Help Wanted
Bay Weekly reporter Ashley Brotherton missed the news this week.
Instead of getting to know crabs in Cambridge, she spent two hours and $4 to go over the Bay Bridge twice.
So she also made the news. She and the thousand of other drivers whose routine 4.3-mile trip across Chesapeake Bay turned into — depending on their disposition and opportunity — hours of frustration, windfall time to play with their cell phones or impromptu, make-the-best-of-it block parties.
Ashley chose her iPhone. “If I hadn’t had my phone, I would have gone nuts,” she said. (She almost did over five recent days of deprivation, as you’ll read in this week’s Stretching Your Comfort Zone.)
Mostly, she was relieved. “I’m just glad I wasn’t coming across during that ‘unusual and slight vertical movement’,” she said. Especially as she was driving her father’s high and blocky mid-1990s Ford work van.
That movement closed the westbound span of the Bay Bridge — all three lanes of it — from 3am to noon Tuesday, when inspection eventually wrote it off to anomalies of wind and repair.
Meanwhile, travelers from the Eastern Shore used the whole older, two-lane eastbound span some of the time, and some of the time that span carried two-way traffic.
Now traffic is flowing with no more than usual congestion, which the Labor Day weekend will likely intensify into gridlock.
One more time, trouble on the only bridge spanning the Chesapeake has proved temporary. Once more, we’re counting that the day will never come when whatever slows down Bay Bridge traffic — from unusual movement to holiday traffic to deadly accidents — doesn’t go away.
Inconvenience has entered our routine of travel, both short and long distance. We’re used to waiting on bridge traffic, waiting in traffic jams, changing our plans and sometimes our conveyances. In 1988, the Gov. Johnson Bridge over the Patuxent, built in 1977 at Solomons, was shut down for repair of structural defects. If you wanted to get from Calvert to St. Mary’s then, you went the old-fashioned way, by boat. Or crossed the Benedict Bridge, which is only a half hour or so north of the Solomons’ crossing.
Detouring around the Bay Bridge would be a bigger deal. The distance is longer: The 195-mile-long Bay is uncrossed from the bridge tunnel at its mouth in Virginia Beach till it meets land in Cecil County.
The traffic is also heavier. Eighty-two thousand vehicles cross the Bay Bridge each day. Our bridge is both a commuter convenience and an East Coast thoroughfare. It’s also aging, with one span completed in 1953 and the other in 1973.
Inconvenience, we’re inured to. We’ve gotten used to the inconvenient fact that our streets and highways are carrying more cars than they were built for. We’re driving more cars and longer distances, even though we’re many years from the Eisenhower era of highway expansion. New highways are few and far between, and new bridges — like the Woodrow Wilson Bridge over the Potomac — even fewer.

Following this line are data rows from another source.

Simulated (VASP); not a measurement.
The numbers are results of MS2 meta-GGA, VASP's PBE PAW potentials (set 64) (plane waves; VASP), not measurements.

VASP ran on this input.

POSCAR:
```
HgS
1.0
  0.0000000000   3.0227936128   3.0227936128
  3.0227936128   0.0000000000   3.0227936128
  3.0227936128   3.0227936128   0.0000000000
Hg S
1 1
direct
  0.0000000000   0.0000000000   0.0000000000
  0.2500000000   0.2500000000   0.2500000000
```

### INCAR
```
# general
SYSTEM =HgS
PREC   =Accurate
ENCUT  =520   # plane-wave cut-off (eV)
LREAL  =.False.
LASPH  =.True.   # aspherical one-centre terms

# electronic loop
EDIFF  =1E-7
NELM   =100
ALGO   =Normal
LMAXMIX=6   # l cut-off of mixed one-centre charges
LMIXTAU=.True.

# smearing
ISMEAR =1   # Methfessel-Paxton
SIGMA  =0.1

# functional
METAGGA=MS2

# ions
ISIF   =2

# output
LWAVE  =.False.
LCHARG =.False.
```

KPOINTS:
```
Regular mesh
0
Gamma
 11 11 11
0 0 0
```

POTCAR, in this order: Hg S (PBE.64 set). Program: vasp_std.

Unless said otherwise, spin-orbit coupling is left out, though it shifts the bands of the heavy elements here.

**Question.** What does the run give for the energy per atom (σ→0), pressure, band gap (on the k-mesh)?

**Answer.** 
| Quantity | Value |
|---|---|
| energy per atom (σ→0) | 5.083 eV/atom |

Yet most of us haven’t switched to public transportation. Except in our cities — like D.C., where engineering innovation gave us Metro in the long-ago days of the Bicentennial — there aren’t enough attractive, efficient options to help the bulk of us change our habits.
We’re used to inconvenience. But impossibility we don’t like. Many of us don’t know what it means.
Until the long shadow of 9/11 passes over our thoughts. As it does this time of year when autumn presents its early calling card of clear air and blue skies.
That fateful week was the only time many of us couldn’t go where we wanted, if where we wanted took traveling by air. Remember the emptiness of the sky when all the planes — except fighters — were grounded?
Working is the theme of your paper this week, which spans the long Labor Day weekend. As you’ll read, we celebrate the jobs we do in Chesapeake Country.
My Labor Day wish is that more of our jobs had to do with transportation planning and construction. America can still send a rover to Mars, and Curiosity’s pictures from the other side of the universe are certainly engaging my curiosity. But we don’t seem to be able to build bridges, improve highways or catch up with science fiction in our invention of new ways to get around our own world. It’s time we start thinking ahead — including thinking how we’re going to pay for getting where we expect to go.